The complexities of actually realizing GEI make its timetable overly ambitious, suggesting that it is mostly a marketing tool for selling Made in China 2025 technologies, rather than a Trojan horse. The plan has been described as “an image-building exercise to support China’s pitch for global climate leadership while strengthening China’s transmission sector and aiding its outbound expansion.”

And yet China’s accumulation of soft power through infrastructure build, trade facilitation, and influence over international regimes are linked. Like the United States in the post-war period, China understands that molding multilateral initiatives is an effective way to advance narrowly national interests without engendering resistance to outright domination. Luckily for them, the United States under Trump has been ceding the institutional field. That allows Beijing to quietly redefine international energy governance. Rather than set-up competing regimes, China has worked within existing frameworks while fostering its own institutions like the Asian Infrastructure Investment Bank (AIIB)—and more recently, GEIDCO.

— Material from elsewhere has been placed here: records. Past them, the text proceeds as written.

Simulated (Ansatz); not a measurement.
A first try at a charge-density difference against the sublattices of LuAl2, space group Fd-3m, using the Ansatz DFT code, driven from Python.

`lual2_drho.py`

Uniting on Climate Change, with Chinese Characteristics

In March 2019, GEIDCO Deputy Director Zhang Yibin boasted that since its founding three years prior, the organization had gathered 602 members from eighty-five countries and regions; signed thirty-one agreements with national governments and international organizations; and launched cooperation programs on idea dissemination, research, and resource sharing. It also set up seven regional offices and thirty-six joint offices around the world.

Its role is to market the GEI scheme in terms that are attractive to developing countries but also familiar to the West—free trade, environmental sustainability, and energy access. In its Action Plan and presentations to international fora, GEIDCO stresses that GEI is about ensuring worldwide access to electricity by 2050 and halving CO2 emissions from 1990 levels.

The UNFCCC describes GEIDCO as a non-governmental organization partner, and GEI as an implementation of the UN Sustainable Energy for All (SE4All) initiative. At last year’s COP24 in Poland, the UN said GEI was “crucial” for the realization of the Paris goals, the GEIDCO Action Plan was billed as a pathway to achieve them, and the organization put on events with names like “Energy Interconnection: Advancing Energy Transition for Sustainable Development.”

That path toward sustainable development, as outlined by GEI enthusiasts, tends to emphasize massive networks under centralized controlled management. Georg Kell, the founding director of the UN Global Compact, calls GEI “a building block towards planetary stewardship.” However, when it comes to other models of transition to low-carbon power systems, like the increasing prevalence of distributed generation and local micro-grids, GEIDCO seems less enthusiastic. At Columbia University, Mr. Liu insisted that we need “centralized large-scale clean energy” and that even localized, distributed generation should be attached to a mega-grid to aggregate surpluses for international sale and balancing.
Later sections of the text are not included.